Book: The New Hunger

"The New Hunger"

The end of the world didn’t happen overnight.

After years of societal breakdowns, wars and quakes and rising tides, humanity was already near the edge. Then came a final blow no one could have expected: all the world’s corpses rising up to make more.

Born into this bleak and bloody landscape, twelve-year-old Julie struggles to hold on to hope as she and her parents drive across the wastelands of America, a nightmarish road trip in search of a new home.

Hungry, lost, and scared, sixteen-year-old Nora finds herself her brother’s sole guardian after her parents abandon them in the not-quite-empty ruins of Seattle.

And in the darkness of a forest, a dead man opens his eyes. Who is he? What is he? With no clues beyond a red tie and the letter “R,” he must unravel the grim mystery of his existence—right after he learns how to think, how to walk, and how to satisfy the monster howling in his belly.

Some years ago, I remember loving Warm Bodies enough that I recommended it to most everyone I know who reads. When I found out that its author Isaac Marion released a novella, I wanted to find a copy of it here in the Philippines–but I never did. So, when I got a copy of Warm Bodies‘s actual sequel, I decided to buy the novella off Amazon.

I’m not sure how important this novella is going to be once I read The Burning World, but I have this to say: The New Hunger does not have anything that I loved about Warm Bodies.
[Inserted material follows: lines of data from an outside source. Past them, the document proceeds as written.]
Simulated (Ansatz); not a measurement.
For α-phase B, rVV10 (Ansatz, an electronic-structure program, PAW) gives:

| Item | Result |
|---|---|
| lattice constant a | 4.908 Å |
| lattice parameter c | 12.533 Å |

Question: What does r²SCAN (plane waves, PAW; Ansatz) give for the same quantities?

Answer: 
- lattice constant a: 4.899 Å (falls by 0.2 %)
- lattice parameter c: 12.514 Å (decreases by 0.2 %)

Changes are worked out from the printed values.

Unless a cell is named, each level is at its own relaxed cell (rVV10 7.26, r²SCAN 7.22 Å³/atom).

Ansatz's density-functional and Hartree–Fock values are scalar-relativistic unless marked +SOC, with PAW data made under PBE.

Yes, the characters are the same. But that’s where I think the biggest problem of the novella stems from: it’s the same. Nothing’s new. The only thing that makes it different from Warm Bodies is the fact that the characters haven’t met each other yet. And while, at the very least, we get some action from the chapters featuring Nora. The ones that follow Julie and ‘R’ are especially dull: there’s no threat, there’s no development–they’re just moving pieces filling time until something bigger happens.

When I first read that there was going to be a novella that serves as a prelude to Warm Bodies, I had hoped it would make the book’s world richer–it did not. It felt like a money-grab for fans of the movie who want something new to sink their teeth into after watching the film.

I hope The Burning World, the actual sequel, isn’t anything like this novella.